My previous assignment, when I was with the Department of Defense, was in Jakarta, Indonesia.  In my apartment complex we had a treadmill, a bicycle, and an elliptical in a glassed-in gazebo in our parking lot.  You can imagine in a tropical country that a glassed-in gazebo surrounded by black top might get a bit warm.  It did.  Also, perplexingly, there was also a grill in the gazebo, though I never saw anyone use it.  I also belonged to the gym at the hotel located three buildings down from my complex.  I even had a trainer there.  The gym had some pretty good equipment, though the air conditioning never seemed to be working, so it was like exercising in a sauna.  And though there was a television in front of each of the machines they were not connected to the machines, so if others were excercising and watching television you had dueling volume issues.  Running outside was difficult.  Jakarta is hot and humid, the sidewalks, if there, are uneven and full of open holes, and are often used as an additional lane by motorcyclists.  On Sundays though it was “car free Sunday” when the main drag was closed to traffic for a few hours.  So if you wanted to battle the crowds it was possible to run.  I did once, but imagine my surprise when without warning the lanes re-opened to traffic and I found myself in the middle lane of a 4 lane highway with cars suddenly driving around me!

But that was in Indonesia and now I was in Ciudad Juarez, Mexico with an infant.

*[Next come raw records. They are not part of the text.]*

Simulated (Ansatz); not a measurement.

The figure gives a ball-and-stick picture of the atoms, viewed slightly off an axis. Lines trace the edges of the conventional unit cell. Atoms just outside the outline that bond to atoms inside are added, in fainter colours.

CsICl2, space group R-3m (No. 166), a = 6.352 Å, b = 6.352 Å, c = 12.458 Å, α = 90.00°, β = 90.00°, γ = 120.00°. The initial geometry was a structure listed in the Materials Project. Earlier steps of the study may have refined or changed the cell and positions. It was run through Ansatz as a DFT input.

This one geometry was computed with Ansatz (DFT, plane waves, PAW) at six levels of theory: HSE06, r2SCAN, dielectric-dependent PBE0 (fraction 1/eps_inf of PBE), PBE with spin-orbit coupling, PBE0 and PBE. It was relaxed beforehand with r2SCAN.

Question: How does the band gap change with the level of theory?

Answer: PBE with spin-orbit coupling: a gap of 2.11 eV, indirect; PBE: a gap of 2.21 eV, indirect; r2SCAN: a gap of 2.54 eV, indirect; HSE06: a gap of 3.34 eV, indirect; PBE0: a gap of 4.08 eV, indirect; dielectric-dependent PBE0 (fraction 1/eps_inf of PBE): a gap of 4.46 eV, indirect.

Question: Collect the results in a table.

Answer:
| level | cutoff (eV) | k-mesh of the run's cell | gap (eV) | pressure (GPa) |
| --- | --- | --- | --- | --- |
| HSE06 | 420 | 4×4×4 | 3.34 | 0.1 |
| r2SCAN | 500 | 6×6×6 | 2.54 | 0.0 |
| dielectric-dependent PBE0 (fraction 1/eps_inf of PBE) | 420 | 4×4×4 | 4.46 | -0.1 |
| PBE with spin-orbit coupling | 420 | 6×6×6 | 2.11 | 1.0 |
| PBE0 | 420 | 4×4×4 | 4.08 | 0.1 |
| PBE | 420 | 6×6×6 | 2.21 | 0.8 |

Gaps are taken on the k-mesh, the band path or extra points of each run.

Ciudad Juarez is located in the Chihuahua desert.  It is a high desert climate.  It is dry and very hot in the summer.  In the winter it is generally in the 30s (farenheit) in the morning but there might be as much as a 30 degree increase by afternoon. The altitude is close to 4,000 feet above sea level.  In the Spring, starting around February, strong winds blow through the city kicking up sand and dust and all manner of things I am apparently allergic to.

So I had exercised abroad before.  I had even exercised thus far as a mom – but in the nice apartment gym in Falls Church, VA while my mother watched my daughter or running with the jogging stroller on lovely Northern Virginia running trails.  But here I was in a new city as a new mom.  I wanted to get back into running, wanted to lose the rest of the baby weight, and wanted to be a role model to my daughter.  How was I going to do that?

I started off going to the Consulate gym where I had access as a member of the Employee Recreation Association.  With a six month old, I would go when it was her nap time and she would snooze happily while I ran on the treadmill.  I also set up my bike on a trainer and rode for an hour or two on Sundays while my daughter napped. I ran my first 5K in September 2013 in Marfa, Texas as part of the Marfa Lights Festival over the Labor Day weekend.  It was hot, I was slow, and I finished the run with a flat tire, deflated completely by a giant desert thorn.  But I did it.  And I kept going.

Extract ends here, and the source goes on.